3M: A 7%-Yielding, 30% Undervalued Dumpster Fire
Summary:
- 3M Company’s stock is trading significantly below its all-time high, down 22% year-to-date.
- The company recently settled a historic $6 billion lawsuit related to “forever chemicals” and faces thousands of other lawsuits.
- 3M has outlined a three-pillar strategy, including a healthcare spin-off and risk reduction initiatives, to potentially turn the company around.
Introduction
It’s time to talk about the 3M Company (NYSE:MMM), the second-biggest disappointment from Minnesota after the 0-3 Vikings.
Excluding dividends, 3M shares are trading more than 60% below their all-time high. They are down 22% year-to-date and less than 1% above their 52-week lows.
In other words, we’re essentially dealing with the lowest stock price since the early stages of the Great Financial Recovery.
The stock now yields 6.5%, which begs the question: are we going dumpster diving or not?

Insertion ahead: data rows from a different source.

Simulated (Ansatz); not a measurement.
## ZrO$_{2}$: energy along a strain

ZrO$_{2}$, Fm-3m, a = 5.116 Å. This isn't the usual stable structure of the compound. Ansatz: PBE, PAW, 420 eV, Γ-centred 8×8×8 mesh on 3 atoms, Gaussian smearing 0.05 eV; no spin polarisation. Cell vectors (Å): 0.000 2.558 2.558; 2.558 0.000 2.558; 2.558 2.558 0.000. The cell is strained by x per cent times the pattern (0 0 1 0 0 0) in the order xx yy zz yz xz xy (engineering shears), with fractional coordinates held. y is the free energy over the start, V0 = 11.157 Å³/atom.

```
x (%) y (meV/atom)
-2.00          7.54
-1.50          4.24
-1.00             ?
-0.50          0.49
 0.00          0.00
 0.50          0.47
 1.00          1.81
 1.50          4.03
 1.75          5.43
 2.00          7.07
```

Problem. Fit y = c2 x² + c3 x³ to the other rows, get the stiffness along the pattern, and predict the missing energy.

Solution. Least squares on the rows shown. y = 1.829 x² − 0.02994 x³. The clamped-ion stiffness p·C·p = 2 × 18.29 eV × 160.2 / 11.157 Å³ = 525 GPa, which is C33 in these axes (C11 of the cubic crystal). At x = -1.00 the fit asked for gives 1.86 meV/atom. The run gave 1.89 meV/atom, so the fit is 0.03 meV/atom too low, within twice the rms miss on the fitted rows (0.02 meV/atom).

In this article, I’ll assess that question, starting with lawsuit news.
So, let’s get to it!
Lawsuits!
More often than not, when I call a stock a dumpster fire (I haven’t done it in a long time), I get massive pushback from investors who disagree. When dealing with 3M, however, I’ve felt that even its long-term investors are getting sick and tired of the many headwinds they had to face over the past few years.
Headlines like the one below don’t help.
The Wall Street Journal wrote that 3M recently concluded a historic $6 billion settlement, marking the largest mass tort settlement in U.S. history.
This settlement is part of 3M’s efforts to address legal concerns tied to so-called “forever chemicals,” for which the company also agreed to pay up to $12.5 billion in a previous settlement.
However, the resolution of these legal challenges is far from over, presenting substantial obstacles for the well-known U.S. manufacturer.
3M faces thousands of lawsuits from individuals and states, alleging that their products containing PFAS chemicals have caused health issues. These cases, including claims related to military-grade earplugs, have become some of the largest product liability litigations in history, leading to significant financial losses for the company.
So, is MMM dead money forever? While one might assume so after being disappointed for many years, there’s light at the end of the tunnel.
Now What?
During this year’s annual Morgan Stanley Laguna Conference, the company elaborated on some key issues, including lawsuits.
This included a three-pillar strategy to get the company back on track.
Healthcare Spin-off: One of the most significant strategic moves 3M is undertaking is the spin-off of its healthcare business. This decision is on track, with the appointment of Bryan Hanson as the new CEO for healthcare. The spin-off is expected to occur in the first half of 2024, pending regulatory and board approvals.
In 2022, healthcare accounted for roughly a quarter of total sales, adding $8.4 billion in sales.
Risk Reduction: To enhance stability and reduce litigation exposure, 3M has recently made two major announcements:
- Combat Arms Litigation Settlement: 3M has reached a broad settlement of approximately $6 billion, resolving issues related to Combat Arms litigation. This includes $5 billion in cash and $1 billion in 3M equity, payable over seven years. The settlement aims to cover all Combat Arms cases, including potential future claims.
- PFAS Settlement: 3M has also reached a settlement with public water authorities in the U.S. with a present value of $10.3 billion payable over 13 years. This settlement addresses PFAS contamination in drinking water and is comprehensive, covering current and future PFAS compounds.
The third pillar is delivering on the 3M promise to deliver the 3M Model.
[…] you have seen based on what you’ve seen with our first half results, the team has executed well. They are starting to make progress, whether it is in our supply chain, whether it is making sure that we are taking care of customers, etcetera. And you can see in the first half – when we came into the year, Josh, we had said we see weakness in electronics, we see weakness in consumer and China was a watch item. As we now look at first half in third and fourth quarter, we are still seeing significant slowness in electronics, consumers. I would say that destocking, I think we have got through the worst of it. – 3M (emphasis added)
Related to the point above, like its litigation-free peers, the company also went through economic challenges on top of everything else.
Speaking of these economic challenges, the chart below compares the MMM stock price (% of its all-time high) to the leading economic indicator, the ISM Manufacturing Index. We can see that the correlation with leading indicators remains high, as MMM is still a cyclical business. However, litigation issues massively amplified the downtrend.
With regard to its financial outlook, the company used the aforementioned conference to give us some valuable insights.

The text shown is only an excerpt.